After covering nine presidential campaigns, I am confident in my ability to prophesize just one thing: The current media storyline of a protracted Gingrich-versus-Romney struggle through the primaries is oversimplified. The eventual GOP nominee may well have a four-letter name (Newt or Mitt), but there undoubtedly will be hairpin turns along the way. To give a hint of the dizzying possibilities ahead, here are five precedents from bygone races that may be echoed on the road to the Republican convention in Tampa:

1. The original comeback kid (1984). Colorado Senator Gary Hart, who had entered the Democratic race as a top-tier candidate, was broke and on the ropes by November 1983. With Walter Mondale and John Glenn dominating the headlines, Hart was reduced to lamenting, “It’s been six months since I was rumored to be dead. How long do I have to stay alive to prove I’m not dead?” The answer: Just long enough for the New Hampshire primary. A surprise but weak (17 percent) second-place finish in the Iowa caucuses gave Hart a media boost. Then in one of the biggest upsets in primary politics, Hart defied the polls and trounced Mondale by 10 percentage points in the first primary. Exit polls revealed that 35 percent of New Hampshire Democrats had made up their minds in the final four days before the primary. Hart swept these voters by a four-to-one margin.

2012 Moral: It’s premature to completely write off Bachmann and Rick Santorum in Iowa and Huntsman in New Hampshire. Remember that in 2008 40 percent of Iowa Republicans and 50 percent of New Hampshire GOP voters were still undecided a week before they voted. 

2. Perseverance in defeat (1976). After losing five straight primaries to Gerald Ford, including a stinging defeat in his birth state of Illinois, Ronald Reagan was a case study in the folly of challenging a sitting president for the nomination. With his fundraisers coming up empty and his candidacy portrayed as a spoiler, Reagan made his last stand in the North Carolina primary. The difference this time was that Reagan unveiled a new issue: the Panama Canal. “We bought it; we paid for it; it’s ours; and we’re going to keep it” was the Gipper’s new refrain. Not only did Reagan win North Carolina handily, but he roared back into the race and carried the fight against Ford to the Republican Convention.

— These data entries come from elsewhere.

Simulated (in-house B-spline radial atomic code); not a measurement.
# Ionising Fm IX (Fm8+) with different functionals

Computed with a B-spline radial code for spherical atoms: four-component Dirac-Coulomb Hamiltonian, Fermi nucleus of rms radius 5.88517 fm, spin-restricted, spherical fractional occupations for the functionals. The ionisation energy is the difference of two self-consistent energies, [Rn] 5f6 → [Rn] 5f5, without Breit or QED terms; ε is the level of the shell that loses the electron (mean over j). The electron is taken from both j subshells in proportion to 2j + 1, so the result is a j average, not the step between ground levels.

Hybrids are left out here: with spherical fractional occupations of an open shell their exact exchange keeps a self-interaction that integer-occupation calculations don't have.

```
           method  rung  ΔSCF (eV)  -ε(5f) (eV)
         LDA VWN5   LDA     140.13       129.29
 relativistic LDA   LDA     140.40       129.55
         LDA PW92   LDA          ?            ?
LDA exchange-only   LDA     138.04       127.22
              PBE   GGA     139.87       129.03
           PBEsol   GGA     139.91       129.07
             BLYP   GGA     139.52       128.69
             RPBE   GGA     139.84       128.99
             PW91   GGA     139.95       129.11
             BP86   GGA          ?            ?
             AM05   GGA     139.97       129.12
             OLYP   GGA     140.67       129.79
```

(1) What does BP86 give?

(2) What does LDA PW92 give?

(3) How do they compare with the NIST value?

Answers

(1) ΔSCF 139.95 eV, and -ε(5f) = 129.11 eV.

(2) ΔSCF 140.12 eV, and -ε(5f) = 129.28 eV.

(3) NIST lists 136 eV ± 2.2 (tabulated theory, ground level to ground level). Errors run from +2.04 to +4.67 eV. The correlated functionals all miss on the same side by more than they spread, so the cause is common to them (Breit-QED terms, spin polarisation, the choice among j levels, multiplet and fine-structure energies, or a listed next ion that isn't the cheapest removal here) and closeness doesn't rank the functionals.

2012 Moral:As Gingrich’s resurrection demonstrates, a candidate these days can keep going without money or momentum as long as there are debates and Fox News interview slots. While Perry is never going to morph into Demosthenes as a debater, he is the sort of ideologue who could hit on an unexpected issue that arouses the conservative base. In fact, in an election season when all Republicans are vying to be Reagan-esque, maybe it is time to get the Panama Canal give-away out of mothballs.

3. Buyer’s remorse (1976). Despite Jimmy Carter’s daunting delegate lead, California Governor Jerry Brown and Idaho Senator Frank Church entered the race in early spring and between them won 10 late-season primaries. The ABC (Anybody But Carter) movement continued to search for alternatives, attempting to coax Hubert Humphrey into the race, but the effort soon fizzled and the unlikely nomination of the former one-term Georgia governor was secured easily at the convention.

2012 Moral: What happens to the Republican race if Gingrich roars through January, destroying Romney and sweeping Iowa, South Carolina, and Florida? GOP insiders like Karl Rove could easily conclude that a Gingrich nomination would cost the Republicans the White House, the potential to win back the Senate, and quite possibly control of the House. Faced with a potential replay of the 1964 Barry Goldwater rout, the party establishment might again quickly start fantasizing about Jeb Bush, Mitch Daniels, Paul Ryan, or Chris Christie. The five-week interlude between Florida (January 30) and Super Tuesday (March 6) could be dominated by these GOP if-onlys. Political analyst Rhodes Cook has calculated that a surprise candidate who entered the race on February 1 could still compete for more than half the convention delegates.

4. Genuine Draft (1964). The 1952 election was a choice between the reluctant and the very reluctant, as both Dwight Eisenhower and Adlai Stevenson had to be coaxed into running. But the ultimate political draft occurred in 1964 when Henry Cabot Lodge won the New Hampshire Republican primary on a write-in vote without every leaving Saigon, where he was serving as LBJ’s ambassador to South Vietnam.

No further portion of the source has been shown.